The Whitewater Common Council met briefly last night, 10.20.20. The agenda for the meeting is available, and a recording of the session appears above.

Two different topics are worth noting (for different reasons): autumn leaf collection and a building rehabilitation project.

A few remarks — 

1. Leaf collection. The city has many homes & apartments, the homes & apartments have yards, the yards have trees, and as most trees shed their leaves in the fall, the city collects bagged leaves from residents’ yards. (Video, 08:55.) It’s a government service, but a small, innocuous, helpful one. In a time of walls and cages and paramilitary federal agents, leaf collection is more than a service – its a kind of balm.

If all government were so small and simple – and it is not – one would have far fewer concerns.

2. A Community Development Investment Grant from the WEDC. Council unanimously approved a grant application for the rehabilitation of a commercial building at 183 W. Main Street (the storefront shop at that location sells antiques). (Video, 12:00.)  The grant covers a portion of the rehabilitation cost.

In the video embedded above, slides show the expected difference between the current building and an architect’s rendering of a rehabilitated one – if the finished work looks as illustrated, it will be a significant improvement.

If there men and women outside the city who wish to rehabilitate properties, they should be encouraged to do so. If there are people who outside the city who have rehabilitated nearly a dozen properties, they should be encouraged to look at a dozen more. (Whitewater does not lack for properties in need.)
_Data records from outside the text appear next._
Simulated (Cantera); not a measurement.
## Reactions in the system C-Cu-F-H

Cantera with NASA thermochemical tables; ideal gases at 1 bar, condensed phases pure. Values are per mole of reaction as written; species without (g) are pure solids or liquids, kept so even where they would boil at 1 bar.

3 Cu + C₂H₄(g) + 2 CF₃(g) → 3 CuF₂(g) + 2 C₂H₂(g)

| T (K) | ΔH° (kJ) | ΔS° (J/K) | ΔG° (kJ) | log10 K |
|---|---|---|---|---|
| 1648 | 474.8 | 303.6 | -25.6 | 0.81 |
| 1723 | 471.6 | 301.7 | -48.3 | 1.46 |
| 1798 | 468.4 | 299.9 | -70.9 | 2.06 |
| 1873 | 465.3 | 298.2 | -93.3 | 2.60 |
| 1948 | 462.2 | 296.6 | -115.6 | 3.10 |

It is a measure of our unfortunate local condition that we’ve not a market strong enough to encourage private investment without government grants.

It is a measure of our unfortunate local own condition that we’ve not more local developers doing something like this.

It is a measure of decades-long failure that since its founding in 1983 the Whitewater Community Development Authority has not ‘developed’ this market so that individual and household incomes would be closer to the national average (rather than low-income across many demographics), allowing – among many things – that Whitewater’s own residents would be able to undertake more projects of rehabilitation in their own city.